By the myPitLab team · Last updated 8 July 2026 · 5 min read
TL;DR
- Many UK drainage and utility clients want KML or KMZ for GIS — not just PDF sheets and DXF for CAD
- GIS handover fails when coordinates are wrong, attributes are missing or geometry was traced from PDFs instead of exported from structured inspection data
- KML suits web GIS and Google Earth; KMZ packages icons and attachments for offline client review
- Export from the same approved inspection record that generates PDF and DXF — one source of truth, three deliverables
- QA before publish prevents the most common GIS rejections: wrong CRS, duplicate IDs, missing pipe attributes

Key takeaways
- KML/KMZ is a client deliverable, not an internal convenience — specify attributes and CRS in the PO
- Points should carry asset ID, cover level, chamber depth and pipe summary fields clients can query
- KMZ with embedded photos helps client validation without opening separate folders
- Never hand-trace PDFs into GIS when structured export exists — trace data drifts from field truth
- Pair GIS export with office QA and client portal delivery
In this article
- Why clients ask for KML and KMZ
- KML vs KMZ — when to use which
- What attributes UK GIS teams expect
- Coordinates and CRS — where exports fail
- From approved inspection to GIS layer
- Frequently asked questions
Introduction
Your drainage survey is done. PDF sheets are approved. DXF went to the designer. Then the client's GIS team emails: "Can we get KML?"

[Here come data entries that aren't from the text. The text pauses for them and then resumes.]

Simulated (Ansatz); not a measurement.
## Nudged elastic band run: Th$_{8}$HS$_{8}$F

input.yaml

It is routine on UK water company, council and developer handovers. Asset points in GIS drive maintenance, modelling and future PAS128 updates. Yet many survey firms treat KML as an afterthought — a quick export from whatever points they have, or worse, digitised from PDF plans.
That creates a second dataset that does not match the inspection record. Wrong eastings. Missing asset IDs. Pipe counts that do not match the chamber sheet. The client opens GIS, spots mismatches, and the whole deliverable package is questioned.
myPitLab exports KML and KMZ from the same structured MH/IC record that powers PDF, DXF and portal delivery — after QA approval. GIS handover usually ships with a formal survey report too; if you produce reports via MySafeOps or myPitLab Field Survey Report, keep asset IDs and CRS consistent across KML and the report transmittal. This guide covers what UK GIS handover actually requires.
Why clients ask for KML and KMZ
| Client type | Typical GIS use |
|---|---|
| Water company | Asset register updates, hydraulic model inputs |
| Council / highways | Drainage network maps, flood management |
| Developer / consultant | Planning conditions, adoption handover |
| Utility contractor | Coordination with existing mapped services |
GIS teams want queryable points — click a manhole, see ID, levels, pipe summary, link to photos — not a flat image georeferenced roughly over a satellite basemap.
If your PO only mentions PDF and DWG, ask early whether KML/KMZ is required. Adding GIS spec late causes rework.
KML vs KMZ — when to use which
KML (Keyhole Markup Language) is XML — points, lines and polygons with attributes. Opens in QGIS, ArcGIS, Google Earth Pro and most web viewers. Human-readable; easy to diff in version control.
KMZ is a zipped KML package — often includes icons, embedded photos or simplified geometry for client distribution. Better when the recipient is a non-GIS stakeholder who wants Google Earth with pop-up photos.
| Format | Best for |
|---|---|
| KML | GIS import, attribute editing, council/water company systems |
| KMZ | Client review, presentations, offline Google Earth packs |
Some clients specify both. Generate from the same source record so attributes stay identical.
What attributes UK GIS teams expect
Minimum useful attribute set per MH/IC point:
- Asset ID — matches PDF sheet and client schedule
- Easting / northing (or lat/long) — in project CRS
- Cover level — mAOD or client-specified datum
- Chamber depth — where recorded
- Pipe count — inbound/outbound summary
- Inspection date — and surveyor or project ref
- Link or embed — photo URL, sheet PDF, or portal link
Optional but valued:
- Defect flags (silted, flooded, structural)
- Ownership / system (foul, surface, combined)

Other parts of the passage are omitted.